Slavery: Not Just Something For The South

Slavery: Not Just Something For The South

Part XII

Some chronology here:
 
1631 Massachusetts launches the "Blessing of the Bay", thus begins the start of the New England trade to West Indies slave plantations.
         
1641 Massachusetts is the first colony to recognize slavery by statute.
 
1712 The killing of 8 whites in slave rebellion in New York City leads to the death of 25 slaves.
 
1741 The Great Negro Plot in New York City results in executions of 31 blacks and 4 whites.
 
1760 Slave population of New England and the Middle Atlantic States has grown to at least 41,000.
 
1772 Newport nears peak as Triangle Trade port, as 230,000 gallons of Rhode Island rum are shipped to Africa.
 
1787 Connecticut and South Carolina delegates to Constitutional Convention in Philadelphia negotiate compromises that count a slave as three-fifths of a person and extend slave trade 20 years. (I had always heard that this was South Carolina alone.)
 
1790 First U.S. Census shows Connecticut and Rhode Island with a combined slave population of 3,500, Pennsylvania with 3,700 slaves, and New York with more than 20,000 black slaves. (Free and enslaved blacks make up more than 19 percent of the U.S. population.)

1793 Eli Whitney of Massachusetts invents the cotton gin, leading to renewed Southern demand for slave labor.  Also no mention here of the textile mills of the New England states that needed more cotton: hence supply and demand.
 
1793 Congress passes first fugitive slave law, setting stage for kidnapping of Northern blacks.
 
1798 The narrative of Venture Smith of Connecticut, on of the first and most important American slave narratives, is published.
 
1807 Rhode Island leads rush to import slaves before transatlantic slave trade becomes illegal on January 1, 1808. The DeWolf family ships an estimated 2,000 Africans to Charleston, S.C. in just seven months.
 

1810 Nearly 200 cotton mills are in operation in the North.
 
1811 New York ships 15,000 bales of cotton to Liverpool.
 
1818 The Black Ball Line begins regular packet ship runs between New York City and Liverpool, signaling New York's emergence as nation's financial and cotton trade capital.
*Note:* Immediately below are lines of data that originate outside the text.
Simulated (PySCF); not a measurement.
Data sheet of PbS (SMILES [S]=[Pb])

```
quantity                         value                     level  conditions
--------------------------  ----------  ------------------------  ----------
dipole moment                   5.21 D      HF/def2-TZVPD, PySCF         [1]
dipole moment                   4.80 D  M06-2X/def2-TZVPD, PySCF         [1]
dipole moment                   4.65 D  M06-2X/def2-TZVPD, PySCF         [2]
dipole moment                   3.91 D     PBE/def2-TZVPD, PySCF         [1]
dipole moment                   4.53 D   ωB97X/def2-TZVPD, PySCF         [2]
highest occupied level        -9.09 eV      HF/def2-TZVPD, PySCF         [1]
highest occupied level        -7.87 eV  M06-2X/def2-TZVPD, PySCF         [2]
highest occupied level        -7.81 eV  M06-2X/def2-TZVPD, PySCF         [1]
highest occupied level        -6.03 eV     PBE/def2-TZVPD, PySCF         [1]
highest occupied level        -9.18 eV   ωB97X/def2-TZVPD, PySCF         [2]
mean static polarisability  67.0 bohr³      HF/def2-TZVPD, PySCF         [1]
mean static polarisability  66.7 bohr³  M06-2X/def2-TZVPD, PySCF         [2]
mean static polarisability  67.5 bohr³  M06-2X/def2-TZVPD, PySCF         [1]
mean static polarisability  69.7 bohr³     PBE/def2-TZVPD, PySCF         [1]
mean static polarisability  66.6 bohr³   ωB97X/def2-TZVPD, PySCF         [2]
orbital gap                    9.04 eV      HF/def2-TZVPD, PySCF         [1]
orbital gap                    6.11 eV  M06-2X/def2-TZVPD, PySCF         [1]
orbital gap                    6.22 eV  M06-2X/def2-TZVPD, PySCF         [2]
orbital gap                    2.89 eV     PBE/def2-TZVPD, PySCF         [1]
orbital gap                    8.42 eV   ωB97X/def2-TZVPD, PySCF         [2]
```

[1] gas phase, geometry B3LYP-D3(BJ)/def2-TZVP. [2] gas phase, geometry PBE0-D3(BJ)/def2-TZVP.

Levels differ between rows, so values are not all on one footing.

1819 New England Society of Charleston, S.C. is founded.
 
1822 Cotton, valued at $3.9 million, is 40 percent of New York's domestic exports. Flour, the city's second-most-valuable domestic export, is valued at $794,000.

1826 Lowell, Massachusetts, is incorporated. Its 2,500 population includes 2,000 textile workers. By 1858, its 52 mills use 800,000 pounds of cotton every week.

1833 Slavery abolished in the British Empire, with compensation to slave owners.
 
1834 Antiabolitionist mob attacks Prudence Crandall's school for black girls, in Canterbury, Connecticut, forcing it to close.
 
1835 Abolitionist publisher and editor William Lloyd Garrison is chased, roped, and paraded through the streets of Boston by a mob and spends the night in jail, the only place the mayor can guarantee his safety.
 
1837 Antiabolitionist mob in Alton, Illinois, kills newspaper editor Elijah Lovejoy, creating a martyr.
 
1842 U.S. Supreme Court Justice Joseph Story of Massachusetts writes Prigg decision, giving federal protection to slaveholders pursuing runaways in free states.
 
1850 Passage of the Fugitive Slave Act leads to mass exodus of free blacks who feel unsafe in Northern cities. Many settle in Canada.
 
Back to the slaves fighting back: In 1657, Hartford , Connecticut there was an uprising.
 
In 1706 the governor of New York ordered the arrest of slaves (who'd assembled illegally) behaving "in a riotous manner" in Brooklyn. "If any of them refuse to submit, then fire upon them, kill or destroy them, if they cannot otherwise be taken."
 
1708: Long Island: An Indian slave and 3 Africans murdered an entire family--the man who owned them, his pregnant wife and their 5 children. When captured, the men were hanged and the woman slave was burned alive.
 
Though risking terrible punishment, rebellion continued through the 18th century and into the 19th century until the decade before the Civil War. In the 1700s, in the North alone, these incidents stand out:
 
A two-year run of unrelated arsons occurred in New Haven, Connecticut, also in Boston, Mass., between 1721 and 1723. Those in Boston led to the execution of a slave charged with burning down a house.
 
In 1737, after sentencing an African for a similar arson in Philadelphia, Pennsylvania, the judge called for the city to pass stronger laws because of slaves' recent hostile behavior.
 
1741, in Hackensack, New Jersey, two slaves convicted of arson were sentenced to be burned alive. The same punishment was ordered in Perth Amboy, New Jersey, in 1750, for two slaves convicted of murder and attempted murder.
 
New York, however, holds the most important place in the chronicle of Northern slave revolts: two of the most violent uprisings in early colonial America happened there. The first, in 1712, set the stage for the arsons, and then the panic, that seized the city 29 years later.